Skip to content

Turning the Fiscal State on its Head

PUBLISHED

Quinn Slobodian (@zeithistoriker) is Professor of International History at Boston University and author of Crack-Up Capitalism: Market Radicals and the Dream of a World Without Democracy.

This post is part of a symposium on Melinda Cooper’s Counterrevolution: Extravagance and Austerity in Public Finance. Read the rest of the symposium here.

** ** **

Melinda Cooper’s fascinating new book offers a much-needed examination of the Virginia School of constitutional economics. Associated most closely with the work of James M. Buchanan, the Virginia School advocated a range of restrictions on the government’s ability to tax its citizens, including constitutional limits on income and property taxes, as well as a federal balanced budget amendment. In assessing the influence of this strain of thought on public policy, Cooper’s work prompts three questions: how did their “counterrevolution” win, what would happen if they really won, and are they still winning?

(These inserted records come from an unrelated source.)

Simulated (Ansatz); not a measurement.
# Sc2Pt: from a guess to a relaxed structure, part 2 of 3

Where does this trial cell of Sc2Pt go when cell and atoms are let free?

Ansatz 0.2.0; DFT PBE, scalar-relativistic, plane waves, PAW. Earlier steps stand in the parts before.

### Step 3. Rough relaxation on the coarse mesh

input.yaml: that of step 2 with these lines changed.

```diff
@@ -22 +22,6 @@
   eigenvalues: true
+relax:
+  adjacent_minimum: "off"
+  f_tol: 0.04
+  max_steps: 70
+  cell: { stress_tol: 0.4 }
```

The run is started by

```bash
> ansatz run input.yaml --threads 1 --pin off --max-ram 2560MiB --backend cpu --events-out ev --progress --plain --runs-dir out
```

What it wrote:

On the first question, Cooper’s contribution to the scholarship on neoliberalism is a laser-like focus on the fiscal state and, above all, the question of taxes. In the past half-century, she argues, the function of the tax-collecting state in the United States was stood on its head. From its origins before World War I and amid the postwar development of the welfare state, the fiscal state was a project of producing collectivities. In the U.K., William Beveridge famously described social insurance as a “pooling of risk.”

By making contributions from our paycheck, at the cash register, or with our annual tax filing, we performed a small act of civic belonging. Crucially, as FDR stressed when he introduced America’s Social Security system, this was not an act of charity but was done with the knowledge that one was paying into an account that one would eventually draw from. Taxes were once a recognition of the tidal cycle of life. We contributed as life waxed and withdrew as it waned.

This was part of the genius of the social contract as mediated through taxation at midcentury: redistribution could also be motivated by self-interest. Not everyone gave willingly, and no cosmic balancing of accounts actually took place, but what Foucault might call the governmentality of the welfare state was one where gains were recycled through the organs of the state to be re-consumed in the form of healthcare, roads, public education, and so on.

What Cooper shows us is how, through arcane transformations of the tax code, the American public came to think of the fiscal state as an unjust burden, even as its redesign perpetuated a new genre of redistribution. The new state created by Reagan and cemented by his successors conjures a powerful illusion: that wealth accumulation happens without—or even in spite of—any mediation through the state. Thus, even as depreciation allowances, pass-throughs, earned income tax credits, mortgage interest deductions, and countless other policies helped to funnel wealth to those who already had assets and left in the cold those without them, the neoconservative state hid from view and the individual appeared to walk on air.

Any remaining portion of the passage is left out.